Improving Layout Performance

Layout performance reporting allows users to review machine errors on pages matched to a given layout version for a Structured document. This can help users understand whether changes should be made to field definitions to improve automation and transcription performance.

For example, consider a field with a Numeric data type but whose values commonly contain letters. If an iteration of that field is sampled for QA, the QA process will likely score the machine’s transcription of that field as a machine error.

By comparing the machine’s response, the correct response as per QA, the field configuration, and the field crop, a user may observe that the data type chosen for that field is a poor fit for its likely values and edit the field definition. This will help to improve the machine’s accuracy and increase automation for future pages.

Example findings and improvements

Below are a few other example layout performance findings and descriptions of what improvements can be made from those findings:

  • As described in the section overview, consider changing a field’s data type if machine errors are often missing or incorrectly transcribing characters. For example, if a field is configured to use the Numeric data type, but errors show the machine transcribing an “S” as “5”, consider changing the data type to one that allows for letters.

  • If pre-printed slashes, dashes, dots, and so on are often left out by the machine but included by human keyers, ensure the dropout setting is disabled for the field.

  • For errors on larger fields, review the size and appearance of the field crop and ensure that the multiline setting is enabled if multiple lines of text are often present.
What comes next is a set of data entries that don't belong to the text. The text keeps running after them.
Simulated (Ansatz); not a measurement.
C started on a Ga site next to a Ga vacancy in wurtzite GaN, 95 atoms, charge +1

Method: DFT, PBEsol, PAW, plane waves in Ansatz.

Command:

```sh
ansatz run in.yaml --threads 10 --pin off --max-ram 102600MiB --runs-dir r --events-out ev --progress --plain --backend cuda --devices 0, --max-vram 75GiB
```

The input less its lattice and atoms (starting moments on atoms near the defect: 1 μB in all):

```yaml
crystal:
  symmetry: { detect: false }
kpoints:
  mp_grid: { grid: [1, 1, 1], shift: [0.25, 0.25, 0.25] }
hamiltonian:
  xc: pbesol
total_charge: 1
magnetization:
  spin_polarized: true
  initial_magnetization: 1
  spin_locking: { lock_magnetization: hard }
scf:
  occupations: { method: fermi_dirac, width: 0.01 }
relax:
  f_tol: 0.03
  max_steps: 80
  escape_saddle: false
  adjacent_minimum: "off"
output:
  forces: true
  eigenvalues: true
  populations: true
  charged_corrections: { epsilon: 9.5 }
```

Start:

  • The recommended document resolution for optimal scanning results is 200 dpi. If the resolution is below 200 dpi, you may still achieve high levels of accuracy and automation, but 200 dpi will ensure more accurate and more automated results.

  • If characters at the end of a value are often missing from the machine’s transcription but included by human keyers, the bounding box size may need to be extended in order to accommodate the full value of the field.